One only has to look at the mighty Greek, Egyptian and Roman Empires to be awed by the societies, structures, temples and places of worship our ancestors created.
Archaeologists are continuing to unearth evidence of advanced societies tens of thousands of years old, with the ability to carve massive stone buildings and monuments. Many were expert astronomers before telescopes or any real knowledge of the universe existed. Some built structures so big, and so perfect, that we cannot replicate their techniques to this day.
We are still mystified by the great pyramids, the Great Sphinx, Stonehenge, Gobekli Tepe, Ggantija, Teotihuacan, Derinkuyu and one of my favourites, Machu Picchu.

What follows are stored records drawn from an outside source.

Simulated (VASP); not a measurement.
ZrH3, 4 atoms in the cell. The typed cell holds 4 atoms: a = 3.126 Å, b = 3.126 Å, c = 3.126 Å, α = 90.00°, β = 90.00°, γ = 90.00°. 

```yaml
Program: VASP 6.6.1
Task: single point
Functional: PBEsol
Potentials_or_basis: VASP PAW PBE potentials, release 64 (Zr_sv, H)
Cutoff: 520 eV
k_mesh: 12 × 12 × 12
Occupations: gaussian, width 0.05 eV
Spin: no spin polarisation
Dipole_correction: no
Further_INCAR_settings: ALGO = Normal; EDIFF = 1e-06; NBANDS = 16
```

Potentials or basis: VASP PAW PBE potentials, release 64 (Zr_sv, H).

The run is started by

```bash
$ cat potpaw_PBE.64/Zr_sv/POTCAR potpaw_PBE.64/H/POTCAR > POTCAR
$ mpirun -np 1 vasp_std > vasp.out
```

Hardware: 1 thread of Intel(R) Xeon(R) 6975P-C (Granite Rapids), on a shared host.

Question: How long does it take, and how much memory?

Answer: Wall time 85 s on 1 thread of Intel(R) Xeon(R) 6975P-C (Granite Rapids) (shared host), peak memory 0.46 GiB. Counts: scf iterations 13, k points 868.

Are we due for another great “reset” – leaving the modern mysteries of Kingdom Tower, Burj Khalifa, The Shard, Sydney Opera House, Taj Mahal and even our own CN Tower or Mississauga’s Absolute World highrises – behind for the future generations to ponder?
As we have seen with many recent natural disasters – floods, forest fires, earthquakes – we are at the mercy of our planet. Maybe it’s the earth’s way of saying “enough is enough.”
Just like our own short lifespan, our world’s existence is but a flicker in the massive expanse of the universe. Our world’s entire history, our human impact, could come and go, with hardly a footnote in the Great Big Book of Everything.
Before that happens, though, maybe we should do what we can to shore up the storm shutters, rebuild, replant, restore and reassure.
Hope, along with concrete action, and a lot of luck, could give us the future we deserve.